God's Two Gifts
A. P. Cecil
The glory of this dispensation is that God is revealed to us as a giver. The New Testament fully makes this known to us, and this is the glory of the Christian life, that having received eternal life from God, we should go forth and show His grace and His free gifts to others. We should be imitators of God as dear children (Eph. 5:1-2), walking in love as Christ has loved us and has given Himself for us, an offering and sacrifice to God as a sweet-smelling savor.
In John 3:16 and 4:10 we have God revealed to us in this blessed way. He is the giver of two gifts: first, the giver of His Son; second, the giver of the Holy Spirit. The first gift is a gift to the whole world of sinners, God's only begotten Son! He who was ever in this relationship with the Father became a man, lived among them, died For them, rose again and now sits on high as the object of faith for any poor sinner who will accept Him. The second gift is only given to those who have accepted the first gift; it is God's gift to His own who have believed on His Son.
The Lord Jesus had to ascend on high and receive from the Father the promise of the Holy Spirit, before He could be sent down on the hundred and twenty disciples who had already believed in Christ. These had already been born again, by hearing the Son's word, and had already become possessors of eternal life in Him by the reception of the first gift. But now they were united to Him by the gift of the Holy Spirit sent down from heaven, made members of His body, of His flesh and of His bones. (See Acts 2; compare with Acts 1:4-5; 1 Cor. 12:13; Eph. 5:30.) Still this second gift is not too high a thing for a sinner to desire it and, when quickened, to ask for it, as we see in the striking instance in John 4. The great mark of it is that it is a gift, and God is therein revealed as a giver, which is the great revelation of the gospel.
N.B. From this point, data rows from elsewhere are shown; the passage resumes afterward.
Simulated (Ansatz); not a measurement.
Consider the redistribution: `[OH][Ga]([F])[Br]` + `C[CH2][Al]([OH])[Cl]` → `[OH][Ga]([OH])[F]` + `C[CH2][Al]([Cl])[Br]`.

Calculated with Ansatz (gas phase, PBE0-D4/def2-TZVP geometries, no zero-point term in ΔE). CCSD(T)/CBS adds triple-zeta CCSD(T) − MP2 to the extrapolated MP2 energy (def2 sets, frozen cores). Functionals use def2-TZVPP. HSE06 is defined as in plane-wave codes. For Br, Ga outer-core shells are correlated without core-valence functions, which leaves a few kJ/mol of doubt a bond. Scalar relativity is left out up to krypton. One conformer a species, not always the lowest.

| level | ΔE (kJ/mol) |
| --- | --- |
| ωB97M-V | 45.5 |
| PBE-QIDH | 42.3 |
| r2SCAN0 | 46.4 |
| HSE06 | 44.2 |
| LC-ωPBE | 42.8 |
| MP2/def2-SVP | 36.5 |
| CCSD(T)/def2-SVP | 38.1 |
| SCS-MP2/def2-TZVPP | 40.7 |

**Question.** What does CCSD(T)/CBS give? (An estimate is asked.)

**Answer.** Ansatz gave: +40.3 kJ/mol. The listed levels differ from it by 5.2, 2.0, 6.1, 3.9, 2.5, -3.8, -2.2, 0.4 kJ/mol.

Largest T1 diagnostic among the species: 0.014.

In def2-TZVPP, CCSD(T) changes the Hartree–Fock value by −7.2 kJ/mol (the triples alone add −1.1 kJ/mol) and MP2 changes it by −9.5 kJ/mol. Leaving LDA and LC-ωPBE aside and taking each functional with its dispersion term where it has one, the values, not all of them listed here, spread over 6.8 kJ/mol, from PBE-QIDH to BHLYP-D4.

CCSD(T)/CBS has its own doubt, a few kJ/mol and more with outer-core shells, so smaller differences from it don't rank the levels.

Let us consider God as the giver of His Son. If the Jew had received the law as God intended him to receive it, the law would have taught him the lesson that he was nothing but a sinner. And instead of thinking of being justified by it, he would have fallen down on his face and cried like the poor leper who was put outside the camp of Israel, "Unclean, unclean!" (Lev. 13:45). For the law not only forbade the bad things he had done, so that he was proved to be a transgressor and guilty in this way, but it was given to unveil the very root of sin. It was to give the knowledge that deep down in the heart there was an evil spring which was continually vomiting forth filth and pollution, and which displayed itself outwardly in the various acts of sin that men commit (Rom. 3:19-20; 8:7). Thus, if the Jew had learned the real lessons taught him by this wonderful schoolmaster, he would have been thoroughly humbled and broken, confessing himself to be nothing but a lost sinner.
But whether the Jew learned this lesson or not, this was what was proved by God during more than a thousand years of test and trial. When this had been fully made known and man was proved to be guilty as well as a poor creature under the power and dominion of sin which ruled over him like a tyrant, then God began to work from Himself. if the very spring of man's heart was evil, God must begin from Himself, outside of man in order to save him. And this is the blessedness of the gospel and the blessedness of John 3:16. We begin with God—God so loved the world!
God was revealed in His only begotten Son. He had been walking about Jerusalem and had been in the temple, and many, we are told, believed in Him when they saw the miracles that He did. "But Jesus did not commit Himself unto them, because He knew all men" (John 2:24), In the presence of God's Son on earth, man was tested afresh, and, as before, he failed under it. Man will believe on Jesus for the miracles. Anything for excitement! If any make a profession, he will follow the leader, but God looks not on the outward appearance; He looks on the heart, There was no proper response in the hearts of this multitude to Him. The faith produced by the miracles as well as the works of man are utterly worthless. He is lost! He must be born again! There may be some, like educated and refined Nicodemus, who believe in a religious way on Jesus, because of the outward signs of power around, and who thus judge and rightly too that Jesus must have been the Christ. But still the verdict goes forth to all, "Except a man be born again, he cannot see the kingdom of God." Not only the fruit is bad, but the tree is bad. Man, as man, is utterly lost.
If, then, man is to be saved, of necessity God must be a giver. That God working in man by the Spirit was not sufficient to save was shown by all the history of the Old Testament saints up to that time. We see this specially in the instance of Job who, though conscious of inward uprightness, and that, too, testified of by God's own word, found it insufficient for righteousness when brought into the presence of God at the end of his trial. Yet it is necessary to be born again to enter the kingdom of the Messiah, the highest blessing for which a Jew was looking. God must therefore give His Son! The Son of Man must be lifted up that whosoever believeth in Him might have eternal life (John 3:14-15). There must be a Person given from outside of man, who, in a holy nature, might take upon Himself the penalty due to sin. This Person must be One who would fully glorify God in every quality of His nature as righteousness, love and light.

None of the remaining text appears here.